Building product-led sales teams

President

A product-led growth (PLG) approach can make it easier to attract new users, but turning those signups into meaningful, recurring revenue can be tricky. As a sales leader, your challenge is to create a sales motion that works with a product-led funnel and culture. Here’s how I’ve seen it work best, from my time at CircleCI, Stripe, and now Pitch. 

PLG has transformed the way teams bring software products to market. Scoring a first touchpoint with your ideal customer has never been easier — in fact, when done right, it happens automatically. But then comes the hard part: Even your product's most enthusiastic champions need to run an internal gauntlet of procurement, pricing, onboarding, training, and more. This is where a sales team can make all the difference. As much as 25% of conversions from free to paid users can be led by sales in a PLG company, versus 18% from the product. 

To create a sales team that delivers value in a PLG-driven motion, you need to know: 

  • When — and who — to hire
  • How to work in sync with demand generation and product teams
  • How to create enablement materials that will make your team more efficient

Know when to hire your team 

PLG remains your company’s bread and butter, so you should only scale hiring once you can prove the value of your new sales roles. To understand what you’re aiming for, build a clear sales model that demonstrates how the inputs of your new function, like team size, will impact outcomes, like projected Annual Recurring Revenue (ARR). 

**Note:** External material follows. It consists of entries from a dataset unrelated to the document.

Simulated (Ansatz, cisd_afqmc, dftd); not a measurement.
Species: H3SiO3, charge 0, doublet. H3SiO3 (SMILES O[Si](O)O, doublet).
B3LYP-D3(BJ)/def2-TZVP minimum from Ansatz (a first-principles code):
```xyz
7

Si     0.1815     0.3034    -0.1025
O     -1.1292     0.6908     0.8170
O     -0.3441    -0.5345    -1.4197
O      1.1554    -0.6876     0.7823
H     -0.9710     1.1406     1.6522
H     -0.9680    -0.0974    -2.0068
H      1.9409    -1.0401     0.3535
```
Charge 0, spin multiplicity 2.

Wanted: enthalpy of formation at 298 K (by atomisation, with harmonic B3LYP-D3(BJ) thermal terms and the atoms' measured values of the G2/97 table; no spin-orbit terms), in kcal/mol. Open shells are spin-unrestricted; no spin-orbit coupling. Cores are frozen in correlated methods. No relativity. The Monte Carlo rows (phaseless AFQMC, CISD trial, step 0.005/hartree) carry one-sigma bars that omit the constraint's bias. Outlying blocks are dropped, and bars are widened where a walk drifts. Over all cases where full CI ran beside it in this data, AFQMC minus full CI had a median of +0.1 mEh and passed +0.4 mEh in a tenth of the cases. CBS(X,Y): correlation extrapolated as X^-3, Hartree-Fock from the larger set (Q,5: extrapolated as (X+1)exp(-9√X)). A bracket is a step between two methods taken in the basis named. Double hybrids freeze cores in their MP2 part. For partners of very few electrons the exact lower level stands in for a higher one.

Your model will be based on the number of leads your team receives from your bottom-up PLG motion. Sales funnel driver metrics should include the number of product-qualified leads, the number and size of deals, and conversion rates per funnel stage. Next, capture outcome metrics like the realistic amount of pipeline your team can create from these leads, win rate, average deal size, and the resulting sales-led ARR.

Plug in industry benchmarks for these metrics to start with, and then refine with real data as you go. With this model, you can justify hiring your first team members — and have goals in place for when they start.

Look for people with sales discovery skills

It may sound obvious, but when building a product-led sales team, hire product-savvy sales reps. Now more than ever, your sales calls double as user and product research interviews. Knowing how to dig into the problems your product doesn’t yet solve and glean useful information — without compromising your sales narrative and risking the deal — is key. Even better? If a sales rep can turn a discovery call into a positive experience that makes closing the deal more likely. 

A talented salesperson can also use calls with large companies to identify new personas for marketing teams to target. These personas might include important stakeholders who aren’t part of the user group, but who still have influence over the purchasing decision. A great sales rep can generate a fresh stream of pain points and feature requests through these additional personas. Your team will also hear about new billing demands — for instance, maybe a large company would rather receive an internationally compliant invoice and pay by wire transfer than with a credit card. 

Triage your product-qualified leads

Qualification is an ongoing process of discovery, and this is never more true than in product-led sales. But your sales team can’t (and shouldn’t) speak to every user. The good news? You already have the data you need to triage the leads they should be connecting with. Here's how to do it:

  1. Begin with product usage data. Create triggers when a user engages with a premium feature, invites more collaborators, or starts using the product more frequently. But hold off on sending all those leads straight to sales. 
  2. Next, layer in firmographic data so you have a fuller picture of your users’ potential value. Ask them to self-segment based on their role, and add third-party enrichment data from the likes of Crunchbase or Clearbit
  3. Then send these high potential, engaged users — your product-qualified leads — to sales for further nurturing. 
  4. Direct engaged leads from smaller companies to self-serve flows in the product.

The best sales processes I’ve implemented have been data-driven, signal-based systems that helped us target and qualify the right leads with the right messaging at the right point in their journey. 

Give your team the tools to get to “yes”

You might have a new team of people ready to nurture high-value leads, but it’ll be an uphill battle if you don’t enable them correctly. This isn’t just about product marketing arming them with messaging and collateral — it’s also about the format that collateral takes. Reps will have to deliver demos to groups with varying levels of product familiarity. When early users who are very familiar with your product bring in their CEO, you’ll need to cater to this mixed audience through modular decks and collateral. 

First, create a flexible sales deck template. This way, your reps can stay consistent in terms of branding, messaging, and design but can easily customize presentations by including the sections that apply and skipping those that don’t. Then consider which other sales enablement tools will contribute to your productivity — especially those designed with product-led sales teams in mind, such as Pocus, Patch, and Spendesk.

A model that’s greater than the sum of its parts

Building a product-led sales team is one of the most rewarding challenges I’ve encountered as a sales leader. You face the traditional problem of creating, empowering, and nurturing a sales organization. Yet you also need to be more data-driven, experimental, customer-centric, and product-minded than usual. 

When this all comes together, it results in a model that’s greater than the sum of its parts. PLG creates a funnel full of sales opportunities. And by winning more “top logos,” sales can yield persuasive testimonials and social proof that attract even more PLG signups.

Sales teams aren’t just an extension of PLG startups — they have a crucial role to play in building a revenue stream that complements and accelerates product-led momentum.